By Chris Rios
A shot from Rooney from inside the 18!!!! Wide left… just missed… Just missed. That seemed to be the theme for the Brits today in their opening matchup against the agéd Pirlo and Co. Time and time again the shots from England sailed over, went wide left, wide right and were parried away by the keeper…. Sturridge was brilliant up top for the English and was able to equalize after a Marchisio’s 37th minute goal, but it was superman Balotelli who stole the show when he netted a go-ahead header goal in the 50th minute. The Brits were shocked… and remained stunned and unable to respond for the remaining 40 minutes… The whistle blew at the end of 90 minutes and British heads around the world hung as their footballing stars, yet again, could not get the job done….
At this point I suspect I have thoroughly offended some English football fans. I mean, what am I saying, right? Couldn’t get the job done? It’s only the first match?! Yes, they lost. Yes, they couldn’t find the back of the net. But there are still two more games! Plenty of time to improve and, most importantly, two more opportunities to gain points and advance to the next round. Right? Well, Sir David Cameron, you are certainly not alone in your sentiments. Surely, the Everton Manager, Roberto Martinez, feels that his Spanish side will certainly be able to overcome their match-one humiliation and advance to the round of 16. Cameroon and Australia may already be raging in São Paulo considering their World Cup records (sorry Mr. Cahill and Sr. Eto), but I know, although both Uruguay and Japan suffered defeats today in their first matches, Lavezzi and Kagawa have no doubt that there teams can advance to the next round and make a run for the Cup. Yet, belief is one thing, and history is another…
In 2010, nine teams suffered defeat in their opening matches. Only one advanced to the round of 16. In 2006, 11 teams lost their first match, two advanced. In 2002, 12 suffered a first match defeat and just one advanced. In 1998, 11 lost in their first match…. not one advanced to the next round. You get the idea… In the World Cups since the field was expanded to 32, less than 10% of teams that lost their first match advanced to the round of 16. To say the least, history doesn’t bode well for teams suffering defeat in their first match–since 1998 only four teams have advanced after a first match defeat…

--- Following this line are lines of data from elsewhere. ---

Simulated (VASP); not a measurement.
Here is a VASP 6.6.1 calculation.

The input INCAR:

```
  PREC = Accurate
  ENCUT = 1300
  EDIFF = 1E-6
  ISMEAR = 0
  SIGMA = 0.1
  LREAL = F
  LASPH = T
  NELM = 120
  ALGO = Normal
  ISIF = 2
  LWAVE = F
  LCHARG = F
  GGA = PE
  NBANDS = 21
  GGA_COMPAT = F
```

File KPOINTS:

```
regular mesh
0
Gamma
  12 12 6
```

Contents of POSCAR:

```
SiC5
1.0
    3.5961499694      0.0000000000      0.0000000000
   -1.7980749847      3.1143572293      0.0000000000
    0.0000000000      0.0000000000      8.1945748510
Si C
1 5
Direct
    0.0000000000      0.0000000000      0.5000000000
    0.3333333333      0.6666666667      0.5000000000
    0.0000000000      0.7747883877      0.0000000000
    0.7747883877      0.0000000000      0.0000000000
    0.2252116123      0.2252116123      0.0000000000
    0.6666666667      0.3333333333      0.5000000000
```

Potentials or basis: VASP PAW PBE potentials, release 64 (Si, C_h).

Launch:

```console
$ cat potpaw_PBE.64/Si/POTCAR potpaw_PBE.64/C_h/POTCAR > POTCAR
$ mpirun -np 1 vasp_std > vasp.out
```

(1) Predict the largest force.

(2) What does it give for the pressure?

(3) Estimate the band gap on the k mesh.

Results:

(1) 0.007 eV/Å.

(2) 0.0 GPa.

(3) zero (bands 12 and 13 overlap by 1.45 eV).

Even great teams lose, but why is the first game so important? It’s only one game right? Sure, it’s only one game but it’s much more than that. It’s the first opportunity for these teams to shake off their nerves. It’s their chance to build their confidence for the next two grueling group play games. Tonight, Costa Rican striker Joel Campbell will go to sleep with a smile on his face and the confidence that he and is team can reach the round of 16 for the first time ever. He will dream of marking his name in the history books, hoisting the trophy and bringing glory to his country.
Tonight, in Manaus, Rooney will lie awake in his bed thinking… what did I do wrong…. what could I have done different…. what if we can’t beat Uruguay on Thursday… What will I say to the millions of devastated fans if we don’t advance…. they will all blame me… When he finally falls asleep, Rooney won’t dream of hoisting the trophy, but will be haunted by his missed shot inside the 18. Casillas can’t stop thinking about the screaming Dutch fans and Van Persie’s header floating over his head into the back of the net, and I’m sure Diego Godín is wondering how is defense allowed three goals against the 28th ranked team in the world….
The first game is critical not just for the opportunity to gain points in the first match, but a win can give a team the confidence it needs to make a run, while a loss can haunt even a great team like Spain or Uruguay right out of the World Cup.